Don't ask me why I was expecting this to be a tedious read. It was anything but.
Master of Ballantrae is the story of two brothers, one good and one bad. James, the wicked one, is heir to the family fortune, is daddy's favorite, and can charm the rattle off a snake. The good brother, Henry, is quiet and self-effacing and not much liked by anybody. The narrator of the story is Mr. MacKellar, the steward of the Durrisdeer estate and one of Henry's only true friends.
The novel is set in England in 1745. James, "the Master", runs off to join Bonnie Prince Charlie who is striving to restore the Stuarts to the throne. When James does not return after several years, he is presumed dead and Henry marries Allison, his brother's fiancée, and becomes the new heir.
But the Master is not dead, nor does he die at several other opportune moments. He seems to have nine lives and with each one he comes back to haunt and torment his brother. Honestly, to read of his constant villainy juxtaposed with his power to beguile and deceive gave me the shivers. And it made the book very hard to put down. As G.K. Chesterton said in his book on Victorian authors, "In The Master of Ballantrae Stevenson proved with a pen of steel that the Devil is a gentleman, but is nonetheless the Devil."

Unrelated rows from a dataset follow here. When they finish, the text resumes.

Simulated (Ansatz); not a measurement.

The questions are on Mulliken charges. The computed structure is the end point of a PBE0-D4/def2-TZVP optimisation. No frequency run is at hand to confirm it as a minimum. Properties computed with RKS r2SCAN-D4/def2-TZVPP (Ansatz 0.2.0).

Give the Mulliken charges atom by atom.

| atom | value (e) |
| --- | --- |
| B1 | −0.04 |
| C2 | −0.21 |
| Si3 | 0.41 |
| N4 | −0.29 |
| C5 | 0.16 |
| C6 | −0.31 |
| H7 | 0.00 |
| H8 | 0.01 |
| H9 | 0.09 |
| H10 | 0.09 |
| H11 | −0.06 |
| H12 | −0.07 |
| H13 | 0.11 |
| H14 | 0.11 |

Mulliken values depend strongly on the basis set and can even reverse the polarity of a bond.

I kept wondering why I've never heard anyone talk about this book. Maybe its because there is no happy ending. Hatred destroys everything. Then why would I recommend it? For one thing, it shows how even a good man can be corrupted when he harbors bitterness. Second, the book is beautifully written. I am already a huge Stevenson fan because of his lyrical and enchanting poetry (Child's Garden of Verses), but this is the first time I've dipped into one of his adventure novels.
Apparently there were two awful movies based on this book. (1953 with Errol Flynn as James, and 1984 with Michael York) Better to stick to the book.